Game Review Scores - Fixed Forever!

- I've been quite enjoying the blog posts of Dan 'Elektro' Amrich of Official Xbox Magazine recently, and one of the most recent ones is titled 'I will now fix the review score problem', and, uhh, does, kinda.

Dan explains: "Recently OXM took some heat for giving Crackdown a 7 out of 10. OMG WE HATED IT, said the readers. But when OXM gives a first-party game an 8 or above, OMG THEY R TEH BIAS. So. After careful consideration, here’s the answer..." What? What? We feel a revelation coming on!

Wow, it's genius. "All games get one of two scores: 7 or 8. As already determined by the audience, 7 means the reviewer hated it. An 8 means the reviewer loved it. There will be no complaining, no arguments about whether a stealth game that gets a 9.8 is actually superior to a shooter game that gets a 9.9. You get a 7 or an 8."

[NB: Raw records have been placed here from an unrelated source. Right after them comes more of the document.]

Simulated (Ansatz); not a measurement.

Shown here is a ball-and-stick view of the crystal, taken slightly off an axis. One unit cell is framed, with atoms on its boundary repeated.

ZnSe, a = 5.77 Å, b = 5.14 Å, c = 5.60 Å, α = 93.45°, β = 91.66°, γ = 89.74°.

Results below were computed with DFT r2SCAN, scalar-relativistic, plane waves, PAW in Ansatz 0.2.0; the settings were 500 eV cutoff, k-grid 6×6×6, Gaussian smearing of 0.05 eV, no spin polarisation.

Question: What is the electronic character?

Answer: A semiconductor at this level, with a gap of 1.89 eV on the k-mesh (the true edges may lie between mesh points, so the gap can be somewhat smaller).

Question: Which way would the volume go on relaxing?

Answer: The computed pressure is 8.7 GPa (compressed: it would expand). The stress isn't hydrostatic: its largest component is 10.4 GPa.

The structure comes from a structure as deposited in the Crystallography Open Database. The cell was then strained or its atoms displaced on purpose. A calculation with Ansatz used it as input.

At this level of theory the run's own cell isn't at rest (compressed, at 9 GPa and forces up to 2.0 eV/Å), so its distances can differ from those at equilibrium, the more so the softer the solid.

He explains why: "It’s a very personal but extremely binary decision at its core. Pull out your wallet and tell me it’s different: It’s worth your money or it’s not worth your money." You know, I see the sarcasm, but he also kinda has a point, right? I've been liking 1UP's Retro Round-up reviews, which do exactly this - thumbs up or thumbs down. Maybe all reviews should go that way, hmm?

Comments

Kinda like what we do at Snackbar, where we rate a game as 'purchase', 'rent', or 'don't bother'.

I can't recall the site that did it, but I do know that I enjoyed the reviews there because they took that "pull out your wallet" idea a little bit further. Instead of giving a score in the "arbitrary value out of arbitrary value" format, each review gave a "how much would I pay for this" monetary value. In effect, the review scores told the reader how deeply they'd have to find the game in a bargain bin before a purchase was justified.

So that's an interesting method, albeit an inelegant and also rather arbitrary one. It doesn't really solve any of the issues inherent in the other scoring methods, though it does make the writer's stance on the game's value much more clear.

The current industrywide scoring standard strikes me as rather dumb and pointless. I always appreciated how Computer Gaming World used to do it (so of course by now they've caved in... sigh): 1-to-5-star rating, with half-stars in between included. 1 was the worst of the worst, 2 was highly mediocre, 3 was perfectly average, 4 was pretty darn good, and 5 was the best of the best. Simple, sensible, balanced, easy for both readers and reviewers to understand. None of this meaningless 8.8-versus-8.9 crap.

kinda like my idea of a 1-3 review score system i came up with long ago.
1 - avoid
3 - play it
2 - make up your own damn mind. based on the accompanying review text, of course. it also serves as a catch all for games that may not appeal to everyone but has value to fans of the genre/style/whatever.
the excellence of games is subjective so there's not real point in having such a fine scale.

I always liked the binary review model (with a possible third "rent" or "for fans" option). If I were to ever do any reviewing, this is the method that I've thought I would use.

I agree that rating to the tenth is crap. I suppose that this is used to distinguish which is better between similar or cross-platform games or some nonsense, but if a reader is seriously that interested in which is better, they'd just read the review to find out which and why instead of just looking at the number.

Reading reviews.. it's a lost art.

Take a page from French encyclopedist Denis Diderot and the way he used to review art in the 1800s: use words. Make the review entertaining and educational. Discuss how the work links to broader issues, trends and criticism. Answer three questions: "how did the game make me feel?", "is this game fun to play?", and "is this game a piece of crap?"

The "objective" review systems are basically just consumer reports responding to the early days when most games were, in fact, pieces of crap, and when the primary function of a review was to warn you away from that crap. The internet has replaced the "crap" warning by providing screen shots and gamepaly videos galore. Accordingly criticism itself should change to fit the times.

I wish the whole number scale for game rating was eradicated and in it's place, we would get well written, informative reviews. A summary of pros and cons could be added at the end of the review if one is too lazy to read through it. That way, it would be up to the reader to determine an appropriate numerical rating if they really needed to see things in percentages and fractions.

...this will never happen. :/

I wish Gamerankings would calculate scores to a source baseline. I.E., find out what the average for all the scores on file for EGM, find the difference between that score and 5, and then correct all the scores so they're distributed across the entire spectrum. The math would be a little more complicated than that, but I'm rusty on my stats lingo. Is 'normalizing' the word I'm thinking of? Anyway, it'd be interesting to see the results.